Not English, ASL and Much, Much More
It's been a Very stressful and busy time. May 24th was emersion ASL. 25th, a dear friend may be homeless if she can't find a night job to supplement her day job. She has pets very dear to her. Been trying to help her find a job and she's been applying Around her day time work hours.
Was so stressful because my first reaction was, "I must take this person in." And I am Not at all ready to do this, even if I Could support another person on my income partially, which is doubtful. And I can't handle any more pets; already have more than I want.
I was very frightened, guilty, angry, and came to the conclusion that I would do whatever I could to help, instead of saying "move in."
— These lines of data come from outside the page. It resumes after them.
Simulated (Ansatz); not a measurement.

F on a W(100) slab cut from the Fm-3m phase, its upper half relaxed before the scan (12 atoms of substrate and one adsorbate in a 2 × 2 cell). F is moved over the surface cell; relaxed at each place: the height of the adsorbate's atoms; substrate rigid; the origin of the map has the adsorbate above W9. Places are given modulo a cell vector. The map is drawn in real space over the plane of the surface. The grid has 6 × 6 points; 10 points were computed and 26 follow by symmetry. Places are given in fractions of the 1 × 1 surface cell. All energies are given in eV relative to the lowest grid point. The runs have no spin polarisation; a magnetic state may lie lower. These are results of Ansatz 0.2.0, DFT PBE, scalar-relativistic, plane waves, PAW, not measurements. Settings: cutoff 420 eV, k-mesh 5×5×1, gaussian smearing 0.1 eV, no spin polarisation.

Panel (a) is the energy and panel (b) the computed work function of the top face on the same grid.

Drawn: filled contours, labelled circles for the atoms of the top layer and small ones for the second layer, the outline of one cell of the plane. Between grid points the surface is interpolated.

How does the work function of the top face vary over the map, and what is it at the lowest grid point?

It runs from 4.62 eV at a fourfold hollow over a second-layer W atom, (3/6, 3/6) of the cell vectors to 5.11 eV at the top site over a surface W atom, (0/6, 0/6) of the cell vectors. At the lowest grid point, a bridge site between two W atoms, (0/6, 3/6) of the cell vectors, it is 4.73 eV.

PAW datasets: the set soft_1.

Ann, the partner of 20 years who died last year was in a very similar situation and although I did not want to I said "move in." We both gained from being Forced economically to live in the same house. We also Fought verbally for Years, struggling to deal with our differences, as in many ways we were complete opposites. We both deeply loved and deeply hurt the other person's feelings. I just Couldn't do it again. So I have been annoying everyone I know to find job openings. I will help with food her food stamps won't cover, offer shower and kitchen privileges, pay to store any frozen food she may have, If a job can't be found, Another job, and listen. I hope my friend won't Need another roof and that I can do enough.
Major weather changes here, planting in the garden, Late, practicing ASL, getting Tons of paper mail and E-mail cries for help, (someone sold my name for Sure!) and I was Certainly trained to feel both responsible and Guilty, but What the hell do they think I am, a Bank?
For the first time in my life I am growing a sense of self-protection. This doesn't mean not caring, it just means there Are no guarantees of Anything for Any of us and it's fine for me to look out for my own interests as well as those of others. Sounds simple, but if you don't have this and must develop it as an adult, it Ain't!
A lot of pain in my shoulders, from sitting crooked in computer chair to read the Braille display, which Is still very helpful. Pain in my hands is worse with ASL and Life!
But I Finally got something which would be Obvious to anyone whose first language was ASL. Many of the signs look rude in English, from an English speaker's point of view, Especially a Sighted English speaker.
But neither ASL not TASL (Tactile ASL) are English. TASL may be a bit closer to English, as it is smaller signs and sometimes mixed with "signed English" signs and fingerspelling by people like me who grew up hearing.
But it Is a different language with its own syntax, word order, and sign derivation unrelated to English words. Many signs are related to old visual cues. The older version of the sign for Girl is drawing a bonnet string down the jaw from under the ear. The sign for Coffee is a grinding motion. And if I understand correctly, signs deaf people have used to communicate for centuries have been developed in many countries. So in American Sign Language there are probably signs related to visual customs of other cultures.
It is difficult to disconnect TASL signs from what they may look like to a sighted English speaker. But with few exceptions, they Aren't related. Some words in other spoken languages may sound funny or rude to hearing English speakers.
I do not know how to spell it but there is a dam near
Lake of the Ozarks, (I think) called Bagnol Dam. For an unknown reason that name with the word Dam cracks me up. It sounds like it ought to be a curse in some other language when people run it together in speech. Ah, Bagnolcamn that!
In the same way TASL signs are a New language for me, a visual language, or in my case a tactile one, with no more relation than Cherokee to English.
Also have been doing a bit of sewing.
I'm fine, just achy and exhausted.
Oh, Philly Collector, you shouldn't have told me about that "Going Out of Business Sale at Maddies Dolls." But it will hopefully be fun to have something to receive which Isn't stressful or painful.
P.S. If I disappear permanently from this blog we can All Thank Blogger.com I must write in word, jump through
Bagnoldamned Blogger hoops, and Then Cut and Paste.
I have been Warned, Support for the Old Blogger format will soon be vanishing and the Current format is Not accessible for a screen reader or Braille display hooked to one. Don't know what I will do then.